My mother gave me an oak dining table that looks nice, but was not
exactly sound, structurally. For many years it did duty in the
library of the school where my mom taught, and eventually became
At any rate, she bought it at a surplus sale, stripped the paint off
it, brushed on a couple coats of poly and gave it to me. It served me
well for a few years, but the structure itself was (pardon the pun) on
its last legs. After a move from balmy southern Louisiana to a
slightly less humid northern Ohio, the thing just fell apart. The
table top joints all gave, and careless handling by me and hundreds of
elementary school students over the years have left the table legs
loose in their sockets.
The table top boards are T&G and are all screwed into the apron (duh)
and the apron is just a 1x6 that stops short of each corner, leaving
room for the leg. Stiffening the apron (was) four pressed sheetmetal
gussets with a hole in the center. A hanger bolt went into the table
leg and had a nut that tightened the hanger bolt to the gusset,
therefore pulling the leg into the apron. Does that make sense?
Anyhoo, one of the gussets just fell out, and the other ones have been
deformed due to tightening and tightening over the years. As for the
table top, there is some nasty-looking glue-type residue on the table
top boards, and I wonder if the tongues and grooves can be salvaged.
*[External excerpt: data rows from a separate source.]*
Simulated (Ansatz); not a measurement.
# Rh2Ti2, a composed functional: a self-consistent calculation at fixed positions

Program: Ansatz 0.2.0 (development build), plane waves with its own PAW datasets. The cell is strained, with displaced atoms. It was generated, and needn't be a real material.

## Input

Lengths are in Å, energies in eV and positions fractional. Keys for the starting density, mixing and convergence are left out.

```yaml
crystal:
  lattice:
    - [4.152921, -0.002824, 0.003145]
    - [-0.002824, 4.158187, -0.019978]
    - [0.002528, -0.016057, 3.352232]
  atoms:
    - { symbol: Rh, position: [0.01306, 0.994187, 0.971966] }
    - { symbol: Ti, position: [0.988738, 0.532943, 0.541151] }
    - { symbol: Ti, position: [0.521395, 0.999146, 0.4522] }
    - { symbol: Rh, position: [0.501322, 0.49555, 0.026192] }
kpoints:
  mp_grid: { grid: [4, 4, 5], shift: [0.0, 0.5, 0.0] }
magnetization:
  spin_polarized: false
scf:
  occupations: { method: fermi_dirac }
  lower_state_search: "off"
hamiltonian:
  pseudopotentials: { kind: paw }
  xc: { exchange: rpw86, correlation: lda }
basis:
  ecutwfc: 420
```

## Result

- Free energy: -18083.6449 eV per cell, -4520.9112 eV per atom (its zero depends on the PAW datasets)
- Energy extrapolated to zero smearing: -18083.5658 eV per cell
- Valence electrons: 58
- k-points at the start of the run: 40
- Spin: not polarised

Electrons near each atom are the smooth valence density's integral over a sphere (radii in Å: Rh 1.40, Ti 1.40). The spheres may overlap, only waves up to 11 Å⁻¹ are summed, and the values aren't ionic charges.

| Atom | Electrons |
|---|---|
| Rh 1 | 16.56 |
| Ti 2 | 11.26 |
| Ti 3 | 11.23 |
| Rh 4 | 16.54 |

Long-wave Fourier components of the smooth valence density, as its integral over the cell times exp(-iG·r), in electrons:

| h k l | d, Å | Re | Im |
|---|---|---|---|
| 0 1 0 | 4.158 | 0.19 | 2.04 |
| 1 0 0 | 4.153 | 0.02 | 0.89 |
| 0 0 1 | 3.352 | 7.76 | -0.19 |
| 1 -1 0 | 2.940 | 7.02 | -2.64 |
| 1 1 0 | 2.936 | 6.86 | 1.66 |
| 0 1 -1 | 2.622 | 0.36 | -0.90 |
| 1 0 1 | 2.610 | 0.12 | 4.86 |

As for fixes, I was thinking that I would just rip off a little of the
edges of the table top boards and re-glue. Do I need biscuits? For
the legs, what? Replace the sheetmetal gussets with wood, screw and
glue in place and just get longer hanger bolts? As for securing the
top to the apron, just one screw in the center of the apron? That
doesn't seem sound, structurally speaking. A groove and cleats?
Also, do I need (or do I want) another stringer running across the
grain of the table top for additional stiffness?
Sorry for the long-windedness, and thanks for the pointers, as always.